I have a service written with webflux that has high load (40 request per second)
and I'm encountering a really bad latency and performance issues with behaviours I can't explain: at some point during peaks, the service hangs in random locations as if it doesn't have any threads to handle the request.
The service does however have several calls to different service that aren't reactive - using WebClient
, and another call to a main service that retrieves the main data through an sdk wrapped in Mono.fromCallable(..).publishOn(Schedulers.boundedElastic())
.
So the flow is:
Mono<Request>
Mono<RequestAggregator>
webclient
Mono.fromCallable(MainService.getData(RequestAggregator)).publishOn(Schedulers.boundedElastic())
Mono<Response>
the webclient calls look something like that:
Mono.fromCallable(() -> GoogleService.getToken(account, clientId)
.buildIapRequest(REQUEST_URL))
.map(httpRequest -> httpRequest.getHeaders().getAuthorization())
.flatMap(authToken -> webClient.post()
.uri("/call/some/endpoint")
.header(HttpHeaders.AUTHORIZATION, authToken)
.header(HttpHeaders.CONTENT_TYPE, MediaType.APPLICATION_JSON_VALUE)
.header(HttpHeaders.ACCEPT, MediaType.APPLICATION_JSON_VALUE)
.body(BodyInserters.fromValue(countries))
.retrieve()
.onStatus(HttpStatus::isError, clientResponse -> {
log.error("{} got status code: {}",
ERROR_MSG_ERROR, clientResponse.statusCode());
return Mono.error(new SomeWebClientException(STATE_ABBREVIATIONS_ERROR));
})
.bodyToMono(SomeData.class));
sometimes step 6 hangs for more than 11 minutes, and this service does not have any issues. It's not reactive but responses take ~400ms
Another thing worth mentioning is that MainService
is a heavy IO operation that might take 1 minute or more.
I feel like a lot of request hangs on MainService
and theren't any threads left for the other operations, does that make sense? if so, how does one solve something like that?
Can someone suggest any reason for this issue? I'm all out of ideas
It's not possible to tell for sure without knowing the full application, but indeed the blocking IO operation is the most likely culprit.

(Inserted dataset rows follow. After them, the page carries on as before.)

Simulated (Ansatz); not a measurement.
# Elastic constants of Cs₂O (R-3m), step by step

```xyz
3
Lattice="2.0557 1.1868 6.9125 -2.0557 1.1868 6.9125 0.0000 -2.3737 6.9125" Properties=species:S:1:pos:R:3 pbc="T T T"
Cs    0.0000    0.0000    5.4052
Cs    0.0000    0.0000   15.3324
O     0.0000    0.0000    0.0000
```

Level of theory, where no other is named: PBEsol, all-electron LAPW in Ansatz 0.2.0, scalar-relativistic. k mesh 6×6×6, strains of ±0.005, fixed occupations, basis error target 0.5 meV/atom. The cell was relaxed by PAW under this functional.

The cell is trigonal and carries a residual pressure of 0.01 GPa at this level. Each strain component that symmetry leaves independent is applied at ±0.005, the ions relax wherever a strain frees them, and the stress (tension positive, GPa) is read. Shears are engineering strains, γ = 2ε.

Schedulers.boundedElastic()
, as its name suggests, is bounded. By default the bound is "ten times the number of available CPU cores", so on a 2-core machine it would be 20. If you have more concurrent requests than the limit, the rest is put into a queue waiting for a free thread indefinitely. If you need more concurrency than that, you should consider setting up your own scheduler using Scheduler.fromExecutor
with a higher limit.